Classification of 365 Scenes by fine-tuning Vision Transformer on Places365 Standard dataset.
The Places365 dataset contains 365 Scenes. Below are a few example scenes.
Images | Labels |
---|---|
Baseball Field | |
Balcony Interior | |
Embassy | |
Fire Escape | |
Kitchen | |
Lake Natural | |
Skyscraper | |
Office Cubicles | |
Reception |
The Vision Transformer model was finetuned on the Places365 dataset with the hyperparmeters as follows:
Hyperparameter | Value |
---|---|
Batch Size | 32 |
Learning Rate | 2e-4 |
Optimizer | AdamW |
No of Epochs | 5 |
Evaluate Validation after |
5000 batches |
The metrics were logged with the help of Weights and Biases. This specific run can be found here.
The Trained Vision Transformer Model was evaluated on the Places365 test dataset and obtained the following results:
Metric | Value |
---|---|
AUROC | 98.90 |
Accuracy Top 5 | 83.52 |
Accuracy Top 1 | 52.47 |
F1-Score | 51.71 |
Precision | 52.70 |
Recall | 52.47 |
- Download the Places365 Standard dataset.

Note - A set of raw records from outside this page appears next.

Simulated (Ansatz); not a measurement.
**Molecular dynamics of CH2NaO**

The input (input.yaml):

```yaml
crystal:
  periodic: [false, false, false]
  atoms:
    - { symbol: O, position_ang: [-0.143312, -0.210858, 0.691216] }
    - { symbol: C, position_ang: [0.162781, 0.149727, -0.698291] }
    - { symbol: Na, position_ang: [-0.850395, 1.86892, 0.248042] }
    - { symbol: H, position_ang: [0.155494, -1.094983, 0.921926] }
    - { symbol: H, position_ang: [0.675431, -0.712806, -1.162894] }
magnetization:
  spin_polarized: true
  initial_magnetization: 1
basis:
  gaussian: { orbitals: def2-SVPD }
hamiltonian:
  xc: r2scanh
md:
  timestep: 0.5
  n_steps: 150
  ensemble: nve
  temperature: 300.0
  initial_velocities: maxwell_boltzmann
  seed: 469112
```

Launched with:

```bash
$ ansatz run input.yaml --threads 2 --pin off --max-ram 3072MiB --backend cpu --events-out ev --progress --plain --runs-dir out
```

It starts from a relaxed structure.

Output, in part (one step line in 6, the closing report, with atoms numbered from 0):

- Install the requirements from requirements.txt.
- Update the paths of
- DATASET_TRAIN_PATH : Path of Places365 Standard training dataset.
- DATASET_TEST_PATH : Path of Places365 Standard validation dataset.
- DATASET_MAPPINGS_PATH : Path to store the dataset mappings for train and test datasets.
- WANDB_PATH : Path to initialize Weights and Bias runs.
- Run preprocess_dataset.py to create a mapping of images.
- Train the model by running the train.py script.
- Evaluate the model on the test dataset by running the evaluate_test.py script.